There’s no shortage of programs to draw missing Catholics back to church, but few can boast of their efforts in a single diocese as “an increase of 92,000 souls who came home!” Such is the claim of Catholics Come Home, a new evangelization effort first tested in the Diocese of Phoenix and now expanding to 16 others, including my own Archdiocese of Chicago, which hired Catholics Come Home for a holiday TV ad campaign designed to bring back the lapsed.
The local response to the new initiative has been mixed. “What’s changed?” a couple of priests of my acquaintance asked. If people have left because of bad preaching, lackluster liturgies, or the church’s position on X, Y, or Z, they’re not likely to find anything different. At the same time a friend who is a pastor pointed out, there’s no harm in trying.

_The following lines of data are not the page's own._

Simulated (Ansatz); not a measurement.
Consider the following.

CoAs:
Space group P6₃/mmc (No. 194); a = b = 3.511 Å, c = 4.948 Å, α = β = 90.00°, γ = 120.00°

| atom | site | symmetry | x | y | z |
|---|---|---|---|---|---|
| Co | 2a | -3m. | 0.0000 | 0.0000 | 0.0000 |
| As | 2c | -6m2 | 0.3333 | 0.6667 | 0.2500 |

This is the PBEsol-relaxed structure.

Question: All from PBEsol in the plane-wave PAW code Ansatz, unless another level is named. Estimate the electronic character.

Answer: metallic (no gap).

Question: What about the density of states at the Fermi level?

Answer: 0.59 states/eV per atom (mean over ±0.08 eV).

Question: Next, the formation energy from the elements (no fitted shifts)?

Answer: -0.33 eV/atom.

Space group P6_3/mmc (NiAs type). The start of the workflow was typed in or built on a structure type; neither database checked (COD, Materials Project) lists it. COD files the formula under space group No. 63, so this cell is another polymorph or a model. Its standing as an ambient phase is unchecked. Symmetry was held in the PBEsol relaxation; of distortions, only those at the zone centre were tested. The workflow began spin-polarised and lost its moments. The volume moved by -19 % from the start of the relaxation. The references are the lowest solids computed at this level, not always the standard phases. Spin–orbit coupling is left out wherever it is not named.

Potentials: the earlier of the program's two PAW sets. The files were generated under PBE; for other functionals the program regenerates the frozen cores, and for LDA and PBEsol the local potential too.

We Catholics can’t deny we have a retention problem. Recent research shows that 10 percent of the U.S. population is made up of former Catholics, and Catholics Come Home gets credit for seizing the opportunity. But I’m not sure a Fifth Avenue-style media campaign with its accompanying price tag is the way to go, though the package includes training for “first-responder” parish workers such as office staff.
To borrow from my old theology teacher, who borrowed from the late U.S. House Speaker Tip O’Neill: “All church is local.” Research on non-practicers shows that most didn’t leave because of big-picture issues such as the teachings on birth control or sexuality or women’s issues; they just drifted away.
Maybe they had a single bad experience in the confessional, or a local chapter of the clergy sex abuse scandal ushered them out. Or perhaps Mass just didn’t offer any good reasons for the drama of dragging the kids out of bed on Sunday morning. But whatever the problem was, it was on the parish level, and it’s on the parish level that change needs to happen.
Let’s face it: One of the chilliest places in town on Sunday morning can be the local Catholic church. You can go to the same 10 a.m. parish Mass for a month and not have anyone speak to you, while the members of the local Protestant congregation will be competing with each other to hand you a donut. I visited a local Episcopal church one Sunday, and the priest actually offered to meet me for coffee later in the week if I had any questions. I kid you not.
That kind of welcome is rarely on our Catholic radar. But while we may not be able to do anything about the church teachings or policies that make some feel unwanted, we can certainly make sure that anyone who walks through the door knows we’re glad to see them.
Such a welcome of course must include those who feel pushed to the margins by Catholicism, but it also requires a generous attitude toward those pierced and spiky-haired teenagers whose looks of mystical derision perfectly accessorize their non-Sunday best. It means avoiding even the hint of a frown when the storm of toys and breakfast cereal spills over from the young family next to you. And it demands the extra effort of reaching across the boundaries created by skin color, native country, and language.
While we’re at it, five minutes of conversation with the elderly (and lonely) parish gossip can’t hurt, nor can a smile to the self-important parishioner who is about to pounce on you to help with the annual rummage sale. “Welcoming” even those we know sets a tone that visitors catch.
Christmas is just the time to practice that kind of welcome, whether for perfect strangers or less-than-perfect regulars. This is the season we remember the welcome God got from his earthly hosts, both bad (King Herod) and good (shepherds, angels, and astrologers).
Grown-up Jesus got the same mix, though his own shockingly broad invitation included women and children, the disabled and deranged, the maimed and chronically ill, prostitutes and condemned criminals. He encouraged his disciples to keep similar company.
With that kind of example, going out of our way to welcome the Christmas Eve crowds shouldn’t be too difficult. Maybe if we got just that part right, our “retention problem” might solve itself.
This article appeared in the December 2009 issue of U.S. Catholic (Vol. 74, No. 12, page 8).